Organize, filter, visualize and explore labeled and unlabeled data with Catalog.
Catalog is a data curation tool for organizing, searching, visualizing, and exploring labeled and unlabeled data (including any metadata). Teams developing and operating production AI systems need a data catalog to enable data selection for downstream data-centric workflows. This includes data labeling, model training, model evaluation, error analysis, and active learning.
How Catalog works
Data can flow into and out of the Catalog in numerous ways. This diagram indicates how data can flow through the Catalog.
|Data in||Data out|
|Catalog can ingest and display the following:|
- Data rows
- Custom metadata
- Media attributes
- Ground truth annotations
|Data can flow out of the Catalog in the following ways:|
Data rows in Catalog can be grouped in the following ways:
- Datasets: A collection of data rows uploaded to Labelbox at one time. You can append data rows to an existing dataset if needed.

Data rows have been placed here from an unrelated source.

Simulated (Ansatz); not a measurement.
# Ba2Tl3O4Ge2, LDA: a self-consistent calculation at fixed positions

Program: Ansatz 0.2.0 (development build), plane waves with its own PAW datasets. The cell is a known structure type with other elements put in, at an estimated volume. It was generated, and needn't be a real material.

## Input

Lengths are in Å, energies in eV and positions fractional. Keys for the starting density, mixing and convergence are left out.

- Slices: A collection of data rows grouped by a saved filter.
You can also choose to view all of your data rows across all datasets and slices by clicking All datasets.
The gallery view is a grid view of the data rows in the Catalog. It is the default view of the Catalog.
If you search data in the Catalog, using filters, only the filtered data rows will show up in the gallery view.
The analytics view helps you understand the distribution of annotations and metadata in the Catalog. You can access the analytics view by clicking on the analytics view icon in the top right.
The analytics view works exactly like the gallery view. If you search data in the Catalog, using filters, only the filtered data rows will show up in the analytics View. This is useful to understand the distribution of annotations and metadata of a specific subset of data.
By default, the analytics view shows the distribution of annotations among the filtered data.
Every line in the histogram represents a feature. If the feature has sub-features, you can see the distribution of sub-features by clicking on the arrow on the left of the histogram bar.
The Analytics view allows you to see the distribution of annotations among the filtered data. To do so, click on Metadata.
Every line in the histogram represents a metadata field. If the metadata field has sub-fields, you can see the distribution of sub-field by clicking on the arrow on the left of the histogram bar.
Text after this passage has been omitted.